There were some standard, old techniques I didn't see. For the set of real numbe...

There were some standard, old techniques I didn't see.

For the set of real numbers R, a positive integer n, and a function f: R^n --> R, we seek x in R^n to minimize f(x). Let z in R^n denote the value of x that minimizes f(x).

Borrowing from D. Knuth's mathematical typesetting system TeX, we let x_i denote component i of x. More generally we use the underscore to denote subscript.

Assume that function f is differentiable and let D_x f(x) be the derivative, that is, the gradient, that is, the vector where component i is the partial derivative if f with respect to component i of x.

(1) Line search. Suppose we have iterations j = 1, 2, ... where x^j is our jth estimate of z.

Then, for positive real number s, our step size, we can the usual gradient descent is

x^{j + 1} = x^j - s D_x f(x^j)

Well, with this approach, it need not be that

f(x^{j + 1}) < f(x^j)

So, an improvement is, for each iteration j, to do a line search to find the set size s. If f is convex, then there is a simple, standard approach to how to adjust s on this like search.

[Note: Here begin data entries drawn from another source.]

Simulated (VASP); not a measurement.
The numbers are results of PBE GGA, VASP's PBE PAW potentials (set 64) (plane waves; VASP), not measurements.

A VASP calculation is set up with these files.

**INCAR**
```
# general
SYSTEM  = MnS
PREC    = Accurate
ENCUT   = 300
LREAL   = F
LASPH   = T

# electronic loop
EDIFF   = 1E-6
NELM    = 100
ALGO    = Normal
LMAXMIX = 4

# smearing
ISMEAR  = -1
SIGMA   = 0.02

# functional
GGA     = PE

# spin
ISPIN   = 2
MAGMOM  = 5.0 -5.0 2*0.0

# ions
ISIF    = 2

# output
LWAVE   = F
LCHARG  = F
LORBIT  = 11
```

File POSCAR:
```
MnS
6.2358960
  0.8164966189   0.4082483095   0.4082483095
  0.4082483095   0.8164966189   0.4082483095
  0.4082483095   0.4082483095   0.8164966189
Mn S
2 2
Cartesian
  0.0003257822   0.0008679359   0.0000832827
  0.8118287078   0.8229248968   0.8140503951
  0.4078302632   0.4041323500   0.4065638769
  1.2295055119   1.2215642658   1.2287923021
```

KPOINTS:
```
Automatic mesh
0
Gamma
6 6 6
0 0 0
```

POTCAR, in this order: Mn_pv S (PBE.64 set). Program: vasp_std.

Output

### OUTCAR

(2) Conjugate Gradients. Gradient descent is vulnerable to a lot of movement in directions that are nearly orthogonal to the best direction. The classic technique conjugate gradients after n iterations improves this situation.

(3) Newton Iteration. The simple Newton iteration for, say, square root generalizes to a function of n variables but, of course, requires finding second derivatives of f.

(4) Quasi-Newton. Look up quasi-Newton that estimates the second derivatives of Newton iteration from the gradients from the iterations.